Today I visited Fort Edmonton Park, a living-history museum with areas re-creating four eras in local history: the Hudson’s Bay Company trading fort of 1846, the pre-railway settlement of 1885, the boomtown of 1905, and the more modern city of 1920. I really enjoy pioneer villages and other living-history sites, and this is a good one. (One website claims it as the largest in Canada, but I think Fortress of Louisbourg is probably still bigger.)

On this hot sunny day, I didn’t try to see all of it in my first visit. I didn’t go to the Fort at all, and I just visited a few buildings on the 1920 street.  I focused on the two eras in between.

Among the things that I noticed or thought about while I was there were the following.
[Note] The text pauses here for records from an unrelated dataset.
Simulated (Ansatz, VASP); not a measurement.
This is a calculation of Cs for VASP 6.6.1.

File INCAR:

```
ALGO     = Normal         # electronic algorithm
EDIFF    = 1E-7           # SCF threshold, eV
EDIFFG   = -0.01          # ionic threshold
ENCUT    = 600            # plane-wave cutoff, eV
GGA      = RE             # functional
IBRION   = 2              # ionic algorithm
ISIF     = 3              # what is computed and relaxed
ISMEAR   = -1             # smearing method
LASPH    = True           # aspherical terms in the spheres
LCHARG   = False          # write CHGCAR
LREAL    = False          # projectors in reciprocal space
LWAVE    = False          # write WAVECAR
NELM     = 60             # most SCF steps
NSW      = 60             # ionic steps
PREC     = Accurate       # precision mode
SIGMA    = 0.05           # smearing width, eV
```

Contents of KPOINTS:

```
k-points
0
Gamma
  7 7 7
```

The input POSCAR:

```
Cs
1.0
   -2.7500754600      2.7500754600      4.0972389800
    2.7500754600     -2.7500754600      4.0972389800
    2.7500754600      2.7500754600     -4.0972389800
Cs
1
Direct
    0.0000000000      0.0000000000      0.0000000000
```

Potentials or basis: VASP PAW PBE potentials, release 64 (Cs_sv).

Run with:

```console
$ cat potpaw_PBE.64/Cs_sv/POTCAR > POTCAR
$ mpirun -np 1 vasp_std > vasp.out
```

  • Almost all the white settlers and residents commemorated by name were born in Ontario, not in England or elsewhere in the British Isles or Europe.
  • So all this settlement, railway access, and development happened generations later than it did in the places I’d lived before this.
  • It’s neat to see historical re-creation of relatively recent eras. My dad was born in the 1920s and lived in a city, and my mum was born in the 1930s but spent much of her childhood in a poor rural northwestern Ontario settlement, so much of what’s shown would be familiar to them.
  • Heck, some of it is familiar to me, because of how we lived at Kareen, the cottage which was built in the early 20th century and never changed much after that. I remember the costumed interpreter at some site in Nova Scotia talking down to 12yo Ann asking if she could guess what something was. “Oh, that’s just a washboard and washtub. My dad uses one of those every week,” she said. I feel really lucky that we got to use those artifacts, not as a museum stunt but as our ordinary life – the toaster that you had to watch and flip by hand, the manual water pump, the Quebec heater – just as my mum got to experience the one-room-schoolhouse for a few months when they had nowhere to live in the city.
  • But I bet that in my lifetime, there will be museum representations of how people lived in suburbs in the 1960s. In the Museum of Science and Tech. in Ottawa there is/was a little display of “modern” kitchens of the 1950s and 1960s.
  • I wonder if I should suggest to the siblings to keep an eye out for potential museum donations in the cottage shed.
  • It’s also interesting to look at household artifacts during this time of handing down china and furniture from our parents and grandparents. In one cozy single-room 1885 house, the costumed interpreter pointed to what I’d call a china cabinet or hutch, saying that the dishes in there weren’t the residents’ “good china”, but would be all their dishes, used for every meal. Our grandparents and parents had china cabinets of good china, teacups, fine glassware, and curious, but only used it on special occasions, and now we’re inheriting it all, probably with even less inclination to use it. Our bone china cups and saucers look very like those on display in the 1905 bazaar. I want to try to use everything I inherited, and I wish I knew more of its provenance.
  • Two of my favourite things on most pioneer-village/re-enactment visits are watching blacksmiths at work and watching weaving, from small handlooms to larger mechanised weaving machinery like at Upper Canada Village. Oddly, I didn’t see either today – I saw a smithy, but not operational, and I didn’t see any weaving at all. Many of the female interpreters were carding wool or knitting with single-ply handspun wool. One young interpreter pointed out the spinning wheel but explained that she was just learning. The gift shop did have some ceintures fléchées for sale.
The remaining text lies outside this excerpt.